As promised, here's the negative binomial.

Consider a sequence of Bernoulli trials with the following characteristics:

- Each trial success or failure
- Prob. of success $p$ is same on each trial
- Trials are independent (notice they are not fixed to specific number)
- Experiment continues until $r$ successes are observed, where $r$ is a given parameter

Then if $X$ is the number of trials necessary until $r$ successes are observed,
we say $X$ is a *negative binomial* random variable.

Immediately we see that the geometric distribution is just the negative binomial with $r = 1$.

#definition[
  Let $k in ZZ^+$ and $0 < p <= 1$. A random variable $X$ has the negative
  binomial distribution with parameters ${k,p}$ if the possible values of $X$
  are the integers ${k,k+1, k+2, ...}$ and the p.m.f. is

  $
    P(X = n) = vec(n-1, k-1) p^k (1-p)^(n-k) "for" n >= k
  $

  Abbreviate this by $X ~ "Negbin"(k,p)$.
]

#example[
  Steph Curry has a three point percentage of approx. $43%$. What is the
  probability that Steph makes his third three-point basket on his $5^"th"$
  attempt?

  Let $X$ be number of attempts required to observe the 3rd success. Then,

  $
    X ~ "Negbin"(k = 3, p = 0.43)
  $

  So,
  $
    P(X = 5) &= vec(5-1,3-1)(0.43)^3 (1 - 0.43)^(5-3) \
    &= vec(4,2) (0.43)^3 (0.57)^2 \
    &approx 0.155
  $
]

=== Poisson distribution

This p.m.f. follows from the Taylor expansion

$
  e^lambda = sum_(k=0)^infinity lambda^k / k!
$

which implies that

$
  sum_(k=0)^infinity e^(-lambda) lambda^k / k! = e^(-lambda) e^lambda = 1
$

#definition[
  For an integer valued random variable $X$, we say $X ~ "Poisson"(lambda)$ if it has p.m.f.

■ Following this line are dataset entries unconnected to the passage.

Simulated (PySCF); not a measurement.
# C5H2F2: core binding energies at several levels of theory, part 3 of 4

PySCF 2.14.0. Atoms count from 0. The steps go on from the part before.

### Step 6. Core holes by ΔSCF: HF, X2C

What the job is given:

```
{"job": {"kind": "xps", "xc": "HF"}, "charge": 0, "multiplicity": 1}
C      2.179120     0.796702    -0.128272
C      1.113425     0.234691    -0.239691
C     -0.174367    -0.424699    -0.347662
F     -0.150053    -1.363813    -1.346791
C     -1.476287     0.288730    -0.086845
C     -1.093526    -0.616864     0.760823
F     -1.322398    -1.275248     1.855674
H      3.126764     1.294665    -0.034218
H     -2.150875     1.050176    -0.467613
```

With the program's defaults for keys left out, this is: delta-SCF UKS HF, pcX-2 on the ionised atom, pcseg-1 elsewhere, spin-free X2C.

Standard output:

  $ P(X = k) = e^(-lambda) lambda^k / k! $

  for $k in {0,1,2,...}$ for $lambda > 0$ and

  $
    sum_(k = 0)^infinity P(X=k) = 1
  $
]

The Poisson arises from the Binomial. It applies in the binomial context when
$n$ is very large ($n >= 100$) and $p$ is very small $p <= 0.05$, such that $n
p$ is a moderate number ($n p < 10$).

Then $X$ follows a Poisson distribution with $lambda = n p$.

$
  P("Bin"(n,p) = k) approx P("Poisson"(lambda = n p) = k)
$

for $k = 0,1,...,n$.

The Poisson distribution is useful for finding the probabilities of rare events
over a continuous interval of time. By knowing $lambda = n p$ for small $n$ and
$p$, we can calculate many probabilities.

#example[
  The number of typing errors in the page of a textbook.

  Let

  - $n$ be the number of letters of symbols per page (large)
  - $p$ be the probability of error, small enough such that
  - $lim_(n -> infinity) lim_(p -> 0) n p = lambda = 0.1$

  What is the probability of exactly 1 error?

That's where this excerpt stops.